NASHVILLE, Tenn. -- If only the bill had contained the word "deer," then perhaps the possum jokes could have been stopped flat. If the bill had just made it clear that someone who hits a deer on the highway can take home the carcass and eat it, then maybe Tennessee would have been spared all the raccoon cookbooks, the dead-skunk songs, the bumper stickers, the sniggering headlines, the laughter that has lighted up the Legislature for the past few weeks.
But no. Instead, the author phrased it this way: "Wild animals accidentally killed by a motor vehicle may be possessed by any person for personal use and consumption."In other words, it would be legal to eat road kill. Legal to eat the thousands of squirrels, opossums, raccoons and rabbits that meet a painfully horizontal death every year beneath rubber tires. As if a state law were preventing anyone from scraping a Happy Meal off the asphalt. As if anyone would even dream of it.
From the clamor of the reaction, it seemed as if the state government had ordered a reversion to Tennessee's mountain-man roots, closing the groceries and forcing residents to hunt for their supper. "Grease the skillet, Ma! New bill will make road kill legal eatin'," read a headline in The Knoxville News-Sentinel last month.
As it happens, there is a legitimate-sounding premise to the legislation, though it immediately became known as the road-kill bill.
Tim Burchett, the notoriety-loving Republican state senator who proposed the law, was recently contacted by a constituent who was fined after he accidentally hit a deer and then gave the meat to a migrant family.
The law currently requires that such accidents be reported immediately to the state Wildlife Resources Agency, which must tag the animal before it can be consumed.
Such accidents happen with increasing frequency in Tennessee, where the deer herd has multiplied more than 200-fold over the past 50 years to its current record size of nearly 1 million. The wildlife agency estimates that there are 10,000 collisions every year between vehicles and deer.
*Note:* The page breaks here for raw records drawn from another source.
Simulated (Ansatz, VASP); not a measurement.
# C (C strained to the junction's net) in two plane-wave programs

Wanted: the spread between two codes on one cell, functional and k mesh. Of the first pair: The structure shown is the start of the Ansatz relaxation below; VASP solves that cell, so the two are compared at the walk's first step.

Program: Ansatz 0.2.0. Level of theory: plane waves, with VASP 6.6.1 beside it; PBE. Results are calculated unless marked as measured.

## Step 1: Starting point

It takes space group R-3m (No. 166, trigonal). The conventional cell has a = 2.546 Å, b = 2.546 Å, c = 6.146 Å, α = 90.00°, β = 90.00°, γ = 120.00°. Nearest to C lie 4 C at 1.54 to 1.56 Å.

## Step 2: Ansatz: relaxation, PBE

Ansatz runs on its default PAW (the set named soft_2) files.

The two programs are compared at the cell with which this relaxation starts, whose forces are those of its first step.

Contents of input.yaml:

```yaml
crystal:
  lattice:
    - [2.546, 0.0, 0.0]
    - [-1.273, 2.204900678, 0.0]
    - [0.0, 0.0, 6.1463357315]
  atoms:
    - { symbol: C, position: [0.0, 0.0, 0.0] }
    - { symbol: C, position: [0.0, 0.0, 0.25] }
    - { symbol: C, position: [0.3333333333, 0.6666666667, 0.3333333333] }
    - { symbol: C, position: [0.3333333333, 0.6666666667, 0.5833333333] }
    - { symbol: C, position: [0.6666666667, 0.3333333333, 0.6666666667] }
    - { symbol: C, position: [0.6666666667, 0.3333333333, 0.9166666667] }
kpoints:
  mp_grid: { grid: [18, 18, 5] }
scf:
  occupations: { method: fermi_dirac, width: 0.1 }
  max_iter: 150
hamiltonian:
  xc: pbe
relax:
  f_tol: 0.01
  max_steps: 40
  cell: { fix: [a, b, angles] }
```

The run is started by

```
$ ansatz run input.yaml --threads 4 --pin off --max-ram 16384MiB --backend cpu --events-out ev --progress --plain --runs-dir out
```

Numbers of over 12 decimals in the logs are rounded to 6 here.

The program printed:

But Burchett believes the tagging requirement is an infringement upon personal liberty, not to mention a waste of perfectly good venison, which, he adds soulfully, could be donated to the homeless.
"I know, because it's Tennessee, everyone's going to make us look like a bunch of hayseed rednecks, and I understand that, and I know the media's getting a big kick out of this," Burchett said. "But after all, the government's supposed to help people with their problems, and this is just a common-sense thing."